This week, I am visiting Japan to represent Australia at the 50th annual meeting of the Asian Development Bank (ADB).  Under Japan’s astute and innovative leadership, the ADB has improved the living standards of millions in the region. 

As founding members, Australia’s collaboration with Japan in the ADB is an example of the strength of our political, economic and security relationship with Japan, and our commitment to boosting prosperity and stability in our region.

The closeness of our relationship reflects a genuine commitment by leaders on both sides to strengthening our ties. In January, Prime Minister Abe visited Australia, reciprocating Prime Minister Turnbull’s visit to Japan in December 2015, and reaffirming our Special Strategic Partnership.  The Partnership is founded on common values and strategic interests in promoting democracy and good governance, opening markets and improving livelihoods in the Indo-Pacific region and beyond. These values and interests underpin our bilateral relationship and the way we work together in key institutions, including the ADB. 

Australia was the second largest donor, after Japan, to last year’s replenishment of the Asian Development Fund, the ADB’s financing arm for the region’s poorest countries.  From 2013-2016, Australia’s support to the ADB, along with that of Japan and other donors, helped build or upgrade 34,000 kilometres of roads and 1,400 kilometres of railways, provided more than 3 million households with new or improved water supply, and trained 2.4 million teachers to provide better education for the region’s students.

Our work is not finished.  Around 330 million people in the region still live on less than USD1.90 a day.  The rapid growth of emerging economies in the region masks pockets of poverty in some areas and further action is needed to address rising inequality, promote productivity-centred growth and avoid a middle income trap.  Beyond Asia, developing countries in the Pacific face unique challenges arising from geographic isolation, small populations, climate change and vulnerability to natural disasters. 

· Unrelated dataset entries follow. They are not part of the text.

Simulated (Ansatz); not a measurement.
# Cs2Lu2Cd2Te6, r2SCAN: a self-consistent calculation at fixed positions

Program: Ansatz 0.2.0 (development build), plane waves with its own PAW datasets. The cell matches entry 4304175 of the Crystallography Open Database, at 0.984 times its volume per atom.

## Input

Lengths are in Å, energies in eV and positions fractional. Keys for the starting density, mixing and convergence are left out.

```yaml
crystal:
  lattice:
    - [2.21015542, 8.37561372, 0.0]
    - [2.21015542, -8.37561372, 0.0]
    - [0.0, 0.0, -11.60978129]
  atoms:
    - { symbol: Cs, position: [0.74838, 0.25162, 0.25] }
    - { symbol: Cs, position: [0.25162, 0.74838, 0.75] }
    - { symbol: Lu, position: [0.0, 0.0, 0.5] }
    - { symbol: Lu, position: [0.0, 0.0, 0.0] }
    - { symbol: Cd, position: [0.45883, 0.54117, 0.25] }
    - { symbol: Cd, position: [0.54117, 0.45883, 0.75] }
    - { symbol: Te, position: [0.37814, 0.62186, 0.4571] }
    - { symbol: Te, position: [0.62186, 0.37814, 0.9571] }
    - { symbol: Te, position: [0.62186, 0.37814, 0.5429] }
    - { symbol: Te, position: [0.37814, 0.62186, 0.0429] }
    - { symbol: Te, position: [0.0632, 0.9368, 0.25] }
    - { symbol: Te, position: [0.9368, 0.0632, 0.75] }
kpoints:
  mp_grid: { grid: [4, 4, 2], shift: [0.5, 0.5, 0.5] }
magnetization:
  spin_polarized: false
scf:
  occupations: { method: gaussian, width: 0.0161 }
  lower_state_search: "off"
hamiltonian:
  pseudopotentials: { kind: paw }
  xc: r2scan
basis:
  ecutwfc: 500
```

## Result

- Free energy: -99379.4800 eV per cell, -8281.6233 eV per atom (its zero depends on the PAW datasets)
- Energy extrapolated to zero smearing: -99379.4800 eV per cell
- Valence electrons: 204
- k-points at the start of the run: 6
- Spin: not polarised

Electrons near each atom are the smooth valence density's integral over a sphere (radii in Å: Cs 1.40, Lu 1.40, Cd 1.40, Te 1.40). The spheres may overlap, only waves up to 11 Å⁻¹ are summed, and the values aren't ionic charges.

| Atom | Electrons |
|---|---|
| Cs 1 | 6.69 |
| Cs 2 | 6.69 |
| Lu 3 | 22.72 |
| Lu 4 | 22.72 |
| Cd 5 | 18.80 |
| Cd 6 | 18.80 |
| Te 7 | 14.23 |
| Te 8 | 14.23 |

At this meeting, we will also discuss the ADB’s corporate vision to 2030.  Along with celebrating the Bank’s successes over the last 50 years, we need to reflect on lessons learned, identify areas for improvement and define new and emerging priorities.  These should include promoting economic reform, private sector development and good governance, and focussing on disaster risk reduction and infrastructure development.    ADB funding in has significantly contributed to regional economic prosperity, security and stability in our Asia-Pacific regions. We need to continue to work together - pooling our talents and resources in institutions like the ADB - to ensure that the economic potential of the region can be fully realised.